Thursday, March 6, 2014

My Real Life

In my real life, I am a woman with two long term partners. I am out about being poly, to all my friends and family and anyone else that wants to talk about it. (I'm also out about pretty much everything else I am in this life: kinky, pagan, pansexual, artist, rabble-rouser, hedonist, dancer, etc.).
My partners are both married, they live with their spouses while I live alone, in an apartment in Portland with two cats. I occasionally date others, but mostly in the last two years I've been rather focused on my existing relationships and my outside social/sexual/dating activities have been limited to a very few close friends and special people. I love my partners deeply, and I honestly expect them both to be part of my life going forward. I don't know for certain what my future holds but my desire is that they both be there to share whatever it is that happens.
I work at having open, stable relationships with my partners and my metamours and, as an extension of that, I try to keep in touch with the others that are connected to this polycule around me. The friends, companions and playmates of my partners and metamours matter to me. These people make up a lot of my world, some are close connections and others are more distant but they are all linked into my life in important ways. In addition to this network, I have my birth family and my own collection of friends, these are people who are vitally important to me.  Most of them live hundreds or thousands of miles away from where I am currently so I don't get to see or talk with them as often as I might like. They don't know my poly peoples all that well, because they haven't really had the opportunity to meet face to face and get to know one another, but they know them by name and by relationship to me. The things that go on in their lives profoundly affect me, if a friend on the other end of the country is sick or hurt it matters to me, if a family member 1400 miles south of here is doing something awesome I celebrate, if a friend on the opposite end of town (or the state, or the country) is in need, I'm there as soon as I possibly can be (if I can be). Its a big part of who I am, my connections and commitment to people I care about, and that is a big part of how I do poly. This is my web, and like any web what shakes one strand will reverberate throughout the web.
I find that many folks can’t fathom egalitarian relationships. Relationships  have history and unplanned turns and I know that I cannot tell my heart how to feel evenly for everyone.  Each relationship is unique and touches me in a different way, and that does play out in my planning and prioritizing. Egalitarian relationships are about giving each relationship the space to grow and be whatever it is that the people involved in that relationship want it to be, they are not about keeping score or giving exactly the same thing to everyone, and they are most certainly not about an outside person determining what can or cannot happen within a relationship that they are not directly involved in.

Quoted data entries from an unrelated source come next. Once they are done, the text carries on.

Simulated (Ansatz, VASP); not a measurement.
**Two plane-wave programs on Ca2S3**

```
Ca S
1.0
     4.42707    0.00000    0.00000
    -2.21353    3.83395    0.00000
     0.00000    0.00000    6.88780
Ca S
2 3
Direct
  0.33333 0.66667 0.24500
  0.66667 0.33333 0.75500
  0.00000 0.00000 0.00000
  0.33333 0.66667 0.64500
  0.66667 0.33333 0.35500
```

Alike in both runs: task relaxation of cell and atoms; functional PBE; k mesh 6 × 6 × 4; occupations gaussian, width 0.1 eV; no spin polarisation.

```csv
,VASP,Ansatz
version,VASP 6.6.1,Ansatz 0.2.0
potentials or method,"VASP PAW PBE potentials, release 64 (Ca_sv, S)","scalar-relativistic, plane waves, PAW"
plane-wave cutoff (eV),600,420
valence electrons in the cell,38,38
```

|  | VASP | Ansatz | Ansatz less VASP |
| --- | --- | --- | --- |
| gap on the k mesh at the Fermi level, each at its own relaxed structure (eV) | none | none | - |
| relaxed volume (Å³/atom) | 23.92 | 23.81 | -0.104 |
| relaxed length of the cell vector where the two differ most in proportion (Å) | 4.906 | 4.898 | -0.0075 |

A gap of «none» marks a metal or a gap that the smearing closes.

I despise hierarchical language, and more often than not I think people are just lazy when they think relationships are simple enough to be defined in these ways.  Being referred to as a "secondary" makes me want to hiss and scratch and bite, not in a good way. If someone wants to have a relationship with me that has set limitations, I expect them to be honest with me about that from the beginning.  Though I will admit, the likelihood of my wanting to start a emotional/romantic/sexual relationship with someone who says, we can't ever spend holidays together, or weekends are off limits, or overnights are not an option, is slim to none. On the other hand, if I find out later that this is the case and they were not honest enough to tell me about it or they haven't actually made the effort to think or talk out any of this until now, I'm unlikely to stick around.  So, yeah, if you and your "other" have a yearning for strict hierarchies, I'm probably not interested in letting you into my heart or my inner circle.
In my real life, I am a mass of chaos and confusion, nothing is simple or plain (and if it was, I'd likely get bored).  So yeah, polyamory.  Because I require connection and independence.  I think that there is space enough in the world and in my heart for more than one person, more than one friend, more than one lover, more than one anything.  I believe in soulmates, they are the people in this world that just belong in your life, there can be lots of them for different times and places and reasons.  But I don't believe that a good relationship means I am "part" of another person, or that I am incomplete without any particular relationship. I want to love whole people who choose to love me. Because I choose this life, every moment of every day.